Although he spent most of his career in the classroom, Dad did take a couple of detours from his job as a tenured professor at Fresno State. In 1966, he took me and Mom back to Australia, where he spent a year teaching as a visiting professor specializing in American government. His 3-year-old son played with plastic trains, drew crayon pictures and befriended imaginary dragons in an apartment overlooking Botany Bay in Sydney.
Dad was twice a finalist to become president of a Cal State university – once in Chico and once in Bakersfield – and he served for six years as dean of new program development for the entire university system. He wrote a textbook on California politics that went through 17 editions and served as a political analyst on virtually every Fresno TV station during election season over a period of more than two decades.

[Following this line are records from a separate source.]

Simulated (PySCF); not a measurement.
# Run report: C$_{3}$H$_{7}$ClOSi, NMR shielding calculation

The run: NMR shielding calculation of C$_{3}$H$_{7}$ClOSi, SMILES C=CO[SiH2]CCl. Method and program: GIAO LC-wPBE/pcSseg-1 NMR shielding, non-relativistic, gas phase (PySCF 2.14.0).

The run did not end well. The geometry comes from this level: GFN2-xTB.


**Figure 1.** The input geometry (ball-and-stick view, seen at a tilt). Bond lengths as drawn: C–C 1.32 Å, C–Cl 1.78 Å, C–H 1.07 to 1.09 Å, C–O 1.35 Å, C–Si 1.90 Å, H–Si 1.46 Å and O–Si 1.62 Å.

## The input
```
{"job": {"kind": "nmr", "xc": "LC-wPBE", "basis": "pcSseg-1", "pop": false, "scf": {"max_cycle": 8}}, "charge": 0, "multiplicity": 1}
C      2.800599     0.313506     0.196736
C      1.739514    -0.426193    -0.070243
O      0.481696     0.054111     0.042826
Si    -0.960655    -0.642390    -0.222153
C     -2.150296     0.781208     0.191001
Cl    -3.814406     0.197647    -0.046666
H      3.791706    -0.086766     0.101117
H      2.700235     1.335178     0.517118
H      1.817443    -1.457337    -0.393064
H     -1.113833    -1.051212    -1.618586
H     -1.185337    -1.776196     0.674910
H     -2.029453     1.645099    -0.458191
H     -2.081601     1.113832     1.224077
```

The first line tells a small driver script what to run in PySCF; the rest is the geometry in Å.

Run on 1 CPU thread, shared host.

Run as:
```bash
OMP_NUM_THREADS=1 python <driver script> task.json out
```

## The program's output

He served as chairman of the California Republican Assembly president of the statewide Academic Senate. He liked to talk about how he had invited then-Gov. Ronald Reagan to speak to the latter body, amid criticism that faculty members weren’t interested in hearing from a conservative politician. Dad introduced Reagan to tepid applause but said that, by the end of the session, he had won over the room to such an extent that he received a standing ovation.
He also recalled a visit to Reagan's office in Sacramento, where the governor invited him to try some jelly beans.
Dad was an interesting character, politically speaking. A lifelong Republican, he was nonetheless once branded the “pink professor” for a wholly imagined sympathy for communism. Yet despite his conservatism, he did hold a number of views that could only be described as progressive, and he valued a willingness to compromise well above any rigid allegiance to partisan dogma. In his later years, he often lamented the gridlock that evolved from a growing refusal to see the other side of things. He’d been trained as a debater to argue either side of a given issue, so it was natural that this refusal to listen to other points of view didn’t sit well with him. It’s yet another value he passed along to me.
But Dad’s life was so much more than politics.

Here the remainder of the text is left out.